HC Deb 10 August 1894 vol 28 cc551-2
MR. WEIR (Ross and Cromarty)

I beg to ask the Lord Advocate whether his attention has been called to a sentence of six months' imprisonment recently passed by Sheriff Substitute Taylor, Forfar, upon George Milne, labourer, for killing a hare on a public road; whether he is aware that, in consequence of Milne's imprisonment, his wife and seven children will probably become chargeable to the Parochial Board; whether he can see his way to reduce this sentence; and whether he will take steps to alter the law so that sentences for such offences may be lighter?

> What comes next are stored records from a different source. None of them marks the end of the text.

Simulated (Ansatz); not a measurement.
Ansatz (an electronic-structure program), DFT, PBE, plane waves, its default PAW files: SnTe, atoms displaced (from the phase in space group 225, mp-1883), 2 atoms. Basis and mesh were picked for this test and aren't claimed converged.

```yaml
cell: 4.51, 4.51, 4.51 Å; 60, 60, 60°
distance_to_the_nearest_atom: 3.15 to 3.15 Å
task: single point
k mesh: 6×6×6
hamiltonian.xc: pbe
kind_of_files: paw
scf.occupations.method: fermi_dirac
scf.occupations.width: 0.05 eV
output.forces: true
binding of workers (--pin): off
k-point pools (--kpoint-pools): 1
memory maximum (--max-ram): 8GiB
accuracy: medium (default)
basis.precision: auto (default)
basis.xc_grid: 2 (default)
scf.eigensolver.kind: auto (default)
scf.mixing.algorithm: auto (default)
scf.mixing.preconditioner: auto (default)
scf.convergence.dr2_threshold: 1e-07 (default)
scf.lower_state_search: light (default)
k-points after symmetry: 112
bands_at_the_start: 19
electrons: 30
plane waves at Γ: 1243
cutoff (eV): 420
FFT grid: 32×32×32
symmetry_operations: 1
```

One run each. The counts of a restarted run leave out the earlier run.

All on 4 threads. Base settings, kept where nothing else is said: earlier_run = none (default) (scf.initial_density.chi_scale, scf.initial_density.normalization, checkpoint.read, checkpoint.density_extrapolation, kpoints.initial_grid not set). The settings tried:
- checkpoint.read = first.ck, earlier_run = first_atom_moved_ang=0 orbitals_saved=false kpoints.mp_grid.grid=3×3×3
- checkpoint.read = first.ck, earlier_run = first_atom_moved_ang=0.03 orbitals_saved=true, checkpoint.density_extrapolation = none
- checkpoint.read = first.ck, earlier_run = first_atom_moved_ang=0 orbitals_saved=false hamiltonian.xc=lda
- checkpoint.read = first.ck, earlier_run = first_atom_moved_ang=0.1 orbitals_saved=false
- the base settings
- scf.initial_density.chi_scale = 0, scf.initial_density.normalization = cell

* THE LORD ADVOCATE (Mr. J. B. BALFOTIE,&c.) Clackmannan,

George Milne was sentenced, as stated in the question, to six months' imprisonment for a third offence under The Night Poaching Act. In 1887 he was sentenced to two months' imprisonment, and in 1889 to three months' imprisonment for this offence. He has been convicted of day poaching five times, and of contravention of The Poaching Prevention Act twice. He has also been convicted of breaches of the peace and assaults, as well as of various thefts, having on two occasions received six months' and nine, months' imprisonment. I am further informed that he never works, and that his house is maintained by his wife, who, while her husband is in prison, has on various occasions received allowances from the Parochial Board. Two of his children now contribute to the expenses of the household from wages earned by them in a factory. From what I, have stated it will be seen that the case is not a favourable one.


asked if the sentence was not one of exceptional severity, and if the right hon. Gentleman would promote a change in the law to prevent such sentences being passed in future?


Order, order! That is a matter of opinion.